I’m sure my neighbors wondered why I screamed, but if they’d seen what I saw, they would have screamed with me.
I picked up the hose to water a potted tree next to our garage, and when I did, a huge tarantula lept at me. I dropped the hose, ran inside, and called our exterminator.
“Help! What should I do?”
Our exterminator laughed. “Stay out of his way!”
Then he continued, “tarantulas are harmless. They do bite, but they look more dangerous than they actually are.”
After my nerves settled down, I started thinking about how easy it was for me to immediately ask for help and, just as importantly, how willingly I listened to the answer I received.
If only asking for help was always this easy! But, in my experience, it’s not.
Most of us struggle with asking for help. Or, if we do ask for help, we wait until we’re desperate–our own “tarantula moment.”

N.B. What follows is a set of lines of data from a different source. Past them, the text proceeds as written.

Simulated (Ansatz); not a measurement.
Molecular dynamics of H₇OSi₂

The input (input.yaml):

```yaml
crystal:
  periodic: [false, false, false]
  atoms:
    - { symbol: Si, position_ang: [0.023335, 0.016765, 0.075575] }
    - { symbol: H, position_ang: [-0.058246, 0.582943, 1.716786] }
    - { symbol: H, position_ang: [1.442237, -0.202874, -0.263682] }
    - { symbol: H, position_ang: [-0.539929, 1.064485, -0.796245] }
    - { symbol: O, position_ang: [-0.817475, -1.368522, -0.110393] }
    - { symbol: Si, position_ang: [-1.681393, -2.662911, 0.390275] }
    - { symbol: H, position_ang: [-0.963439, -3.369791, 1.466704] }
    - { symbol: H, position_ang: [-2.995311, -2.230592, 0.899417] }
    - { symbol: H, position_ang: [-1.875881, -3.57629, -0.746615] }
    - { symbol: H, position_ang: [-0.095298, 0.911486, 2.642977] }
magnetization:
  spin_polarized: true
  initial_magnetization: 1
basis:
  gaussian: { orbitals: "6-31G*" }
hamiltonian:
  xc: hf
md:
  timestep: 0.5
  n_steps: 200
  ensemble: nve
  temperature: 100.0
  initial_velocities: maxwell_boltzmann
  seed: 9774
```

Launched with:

According to studies, there are several reasons we don’t ask for help, even when we should. See if any of these apply to you:
- We’re an over giver
- We are codependent
- We are trapped in a victim mindset, and asking for help means we can no longer play the victim card
- We don’t want to be seen as “needy”
- We think it’s better/safer/easier to go it alone
- We don’t want to bother others
- We derive a large part of our self-esteem from doing things ourselves
Other studies show that overcoming these obstacles and asking for help has huge benefits:
- We experience less stress and anxiety
- We find solutions quicker and achieve goals faster
- We connect with others
- We grow in trust and intimacy and feel supported by others
- We allow others to feel valued by us
Asking for help means we have to simultaneously lay aside our pride and our insecurity. Pride, because saying, “help me” means we have to drop the mask of being super-woman in all areas of life. Insecurity, because we must overcome the fear of bothering someone when we ask for help.
The fact is, all of us need help in some area, whether it’s in our personal life, professional life, spiritual life, or relational life.
But, only those of us who seek help find it.
And, just as vital, only those of us who let others help us benefit from the ask.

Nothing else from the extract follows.